Great Expectations: Connect

connectHomily at St Philip Evans, for the Second Sunday of Advent, 2016.

Once again, I’d like to invite the children preparing to make their First Holy Communion next summer to come and sit together at the front.

How many of you have brothers or sisters living at home with you?

How many of you never argue with your brothers or sisters?

How many of you argue with your brothers or sisters pretty much every day?

Being part of the Church is like being part of a really big family. There will be some people you’ll get on with really well. There’ll be other people you won’t get on with at all.

Once, at priest training college, there was a student who asked me to help him with a particular project. He wasn’t someone I naturally clicked with as a friend. But he had asked for my help, and I persevered. Slowly a real friendship grew. It is within our power to make any stranger into a friend!

St Paul talked about “tolerating” other people the way Jesus did. Often when I read the stories of Jesus, I imagine him looking at his disciples and having a face-palm moment: “Don’t you lot get the idea yet?” – but He persevered.
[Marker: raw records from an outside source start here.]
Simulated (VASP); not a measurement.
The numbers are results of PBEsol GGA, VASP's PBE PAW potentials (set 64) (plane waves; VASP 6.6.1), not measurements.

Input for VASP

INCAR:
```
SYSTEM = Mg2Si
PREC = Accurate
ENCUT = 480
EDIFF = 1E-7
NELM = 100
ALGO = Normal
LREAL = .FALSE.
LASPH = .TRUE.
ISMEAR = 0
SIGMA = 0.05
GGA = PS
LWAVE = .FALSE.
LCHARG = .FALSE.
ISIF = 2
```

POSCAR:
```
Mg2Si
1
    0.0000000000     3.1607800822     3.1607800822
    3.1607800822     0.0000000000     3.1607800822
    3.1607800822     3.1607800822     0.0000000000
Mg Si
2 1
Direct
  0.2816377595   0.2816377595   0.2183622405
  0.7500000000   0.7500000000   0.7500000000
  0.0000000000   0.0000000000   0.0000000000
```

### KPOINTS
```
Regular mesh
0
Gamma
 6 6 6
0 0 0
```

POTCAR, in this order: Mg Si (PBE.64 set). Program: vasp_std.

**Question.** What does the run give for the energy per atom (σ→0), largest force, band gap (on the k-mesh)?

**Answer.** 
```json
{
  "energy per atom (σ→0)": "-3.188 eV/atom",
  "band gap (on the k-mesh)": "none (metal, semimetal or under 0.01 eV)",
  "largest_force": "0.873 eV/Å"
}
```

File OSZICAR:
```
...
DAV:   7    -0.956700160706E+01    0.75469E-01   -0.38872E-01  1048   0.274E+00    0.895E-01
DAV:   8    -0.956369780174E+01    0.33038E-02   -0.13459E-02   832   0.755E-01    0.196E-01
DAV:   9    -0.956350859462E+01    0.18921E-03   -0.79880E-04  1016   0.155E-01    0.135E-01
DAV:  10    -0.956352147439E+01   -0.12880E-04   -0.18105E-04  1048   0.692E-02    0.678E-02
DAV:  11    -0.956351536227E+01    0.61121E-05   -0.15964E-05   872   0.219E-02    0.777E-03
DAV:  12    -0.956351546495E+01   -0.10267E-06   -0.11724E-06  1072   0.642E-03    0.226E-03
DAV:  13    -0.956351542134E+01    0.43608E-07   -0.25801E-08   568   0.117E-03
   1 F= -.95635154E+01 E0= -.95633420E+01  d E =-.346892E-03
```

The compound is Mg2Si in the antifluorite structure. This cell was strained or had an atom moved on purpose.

Sometimes we are stuck with people we don’t get on with – in school, or in our First Communion class. One of the most important things we have to learn is to be kind and helpful to people we don’t like.It’s easy to be kind to people we do like. Everybody does that! Jesus came to teach us to be kind to the people who get on our nerves!

St Therese of Lisieux was so irritated by the way one nun clicked her rosary beads, she made a firm resolution to be extra-kind to that sister so that no bitter feelings could poison that relationship. When St Therese died, the clicky nun was very surprised to read that in St Therese’s journal – from the way she’d been smiled at, she thought she was one of the saint’s favourite sisters!

Last week, I promised to talk about six words which are our Catholic family values. This week’s word is CONNECT. The Acts of the Apostles tells us that the first Christians were faithful to “meeting together”. Why? Our task is to build a community where every person is loved. Sometimes we do that by helping strangers in need. But the best way to love our neighbours is by spending time getting to know them – especially the ones we don’t naturally get on with. So we have to do more than just be kind to people when we are in school in church or in First Communion class. We must choose to spend time with other Catholics because they are Catholics. If you’re in a Catholic School, that’s easy! But the grown-ups aren’t, so I need a word with them for a moment.

Our Parish Mission theme was “Great Expectations”. I believe that God has certain expectations of us as members of His Church. I believe that God expects us to more than just attend Mass together. Imagine a family where all the members went to the cinema together, but never spoke to each other when they got home! That would be a really dysfunctional family. We can do better than that!

I would like each of you to think of one way you could have a conversation with Catholics, because they are Catholics, at least once a month. Here are some ideas:

  • Come to coffee after Mass on the second Sunday of each month.
  • Come to Alpha or Call to Question, or one of the Homegroups I will be putting in place after Christmas.
  • Have a chat with the person who is sitting next to you after Mass.
  • Join an organisation like the Union of Catholic Mothers (for women), or the Catenians or the Knights of Columba (for men).
  • Invite a member of you own family to have a faith-filled conversation. If they go to Mass somewhere else, you could even compare notes on the sermons you heard this weekend!

The prophet Isaiah had a vision of a perfect society of peace – the lion and the lamb lying down together.

St Paul wrote to the Romans with a vision of an imperfect society – one that needed toleration. We people who belong to the Church are not perfect. You might have heard the saying: “The Church is full of sinners – and there’s always room for one more!”

A preacher often has to speak about the way we behave. There are some behaviours which are not welcome in a Church community. But there must be no PEOPLE who are unwelcome in a Church community. Even the Pharisees and Sadducees were welcome in John the Baptist’s community, as long as they were willing to truly change.

My vision of a Christian society is one where we choose to meet with other Catholics on a regular basis. If we don’t do that yet, that might be a change God is asking us to make in 2017. Where, when and how we do this will be different for each one of us. But it is a choice we can all make, and review each year. Only connect!

Now, back to the children. I have a challenge for you. If you are at St Bernadette’s school, I’d like you to talk to at least one pupil from St Philip Evans school each week. And the same the other way round! By the end of the First Communion course, can you find someone who supports the same sports team, or has the same hobby as you? Be careful – I might check up after Easter!